The first CD opens with five sonatas, all but the middle in C Major, that odd-man-out an A minor. These are performed on the Steinway No. 4 in the Conservatorium’s collection; this one is assessed by the performer as having ‘warm, sunny tones’ and ‘an openness of sound’ that is best suited to these uncomplicated tonalities. The K. 420 makes a pleasant enough call to arms with its internal repeated trumpet notes, only some slight hesitations at negotiating the odd left-hand leap acting as a distraction to a vital enough reading. The Cantabile K. 132 is distinguished for its care with detail, like the different types of tremolo in bars 29 and 31 (later, bars 69 and 71) and the carefully applied splaying of certain left hand chords.

The K. 54 A minor is a crossed-hands test, Holtham handling those passes with a minimum of delay, and he keeps the double-octave rhetoric at the end of each half fairly light. Again, the well-known K. 159 jig sounds jaunty if under-emphatic, particularly in off-the-beat high note bars like 14-16 and 18-20 where you’d expect some bite. Last in this cluster, the K. 461 is an uneven collation where ideas are juxtaposed and interpretation becomes pretty much a question of rhythmic impulse. Holtham splits the sonata into clumps, inserting pauses as demarcation lines, particularly in the second half’s G minor pages. But the work is odd, not least for the Schubertian suggestions starting at bar 84, and again for those Clementine bursts of contrary motion.

Holtham moves to Steinway No. 2, which is variously described s ‘svelte’, ‘acoustic bitter dark chocolate”, having ‘a rasping quality in stronger dynamics’ and ‘an especially dramatic presence’. So, naturally, enough, it becomes the vehicle for minor sonatas in all the white keys but B. The K. 7 in A minor bounded where I would have liked more bounce as well as a sacrifice of ornamentation for speed, plus a clearer definition of those triplet bursts at bars 45-6, 53-4, and at the equivalent places in the second part. The following K. 263 in E minor suited Holtham’s severe approach much better with a deft alteration between gravity and questioning, the only problem an uneven rhythmic flow across bars 69 to 71 on both runs-through.

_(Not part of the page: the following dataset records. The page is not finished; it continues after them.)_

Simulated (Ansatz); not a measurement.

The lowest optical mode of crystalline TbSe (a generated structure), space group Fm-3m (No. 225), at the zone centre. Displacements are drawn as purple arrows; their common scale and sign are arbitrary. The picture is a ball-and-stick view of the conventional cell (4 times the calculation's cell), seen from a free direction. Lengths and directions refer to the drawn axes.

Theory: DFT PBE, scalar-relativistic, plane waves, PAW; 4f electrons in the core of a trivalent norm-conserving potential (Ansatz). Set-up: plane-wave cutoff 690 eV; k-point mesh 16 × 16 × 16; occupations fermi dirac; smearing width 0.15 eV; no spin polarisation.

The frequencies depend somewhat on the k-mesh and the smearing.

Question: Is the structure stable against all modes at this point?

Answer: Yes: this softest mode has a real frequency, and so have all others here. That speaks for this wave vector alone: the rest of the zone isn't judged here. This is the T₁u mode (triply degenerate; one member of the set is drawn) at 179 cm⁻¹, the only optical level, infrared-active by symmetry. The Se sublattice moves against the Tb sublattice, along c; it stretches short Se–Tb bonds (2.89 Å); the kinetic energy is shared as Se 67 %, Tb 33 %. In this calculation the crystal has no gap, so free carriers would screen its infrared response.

The first half of the D minor K. 517 appeared to suffer from more irregular delivery in some early right-hand quaver groupings but it was hard to tell if this came about because of a deviation from digital regularity or from the pianist’s individual note dynamics. Suffice to say, the problem didn’t appear after the half-way mark. As for the jauntily grave K. 426 in G minor, this also played to Holtham’s strengths, delineated with an attractive finesse and inevitability despite the inbuilt pauses. Again, you would be pressed to find fault with the C minor K. 84, except for those awkward scales in bars 63, 64, 66 and 67 with their two interpolated demi-semiquavers which disrupt the regularity that obtains up to that point and which are hard to integrate successfully. As for the K. 239 in F minor, this made an unsatisfying ending to the No. 2 Steinway output because it was delivered at an uncomfortably rapid pace. It didn’t matter in the polonaise bars but the downward scales came over as uneven and uncomfortable, particularly in this most interesting of the minor key pieces.

The most commonly used of the Conservatorium Steinways, No. 3, is described as owning ‘great tonal adaptability’ – in fact, ‘a genial tonal openness . . . like an acoustic smile’, which makes it appropriate for ‘the dashing virtuosity’ to be found in the following set of six sonatas. You can hear the benignity in the F Major K. 366 which opens this second disc’s six-part series and the experience would be unblemished if not for two right-hand passages in 6ths (bars 31-2, 39-40; later 58-61)) which sound awkward, unexpectedly difficult in their execution during an otherwise fine toccata. There’s a splendidly firm touch to the B flat Major K. 545, despite an odd falter in the left-hand solo at bars 5-6, and a tendency to elongate the bar’s time-space for the sake of ornamentation from bar 12 on.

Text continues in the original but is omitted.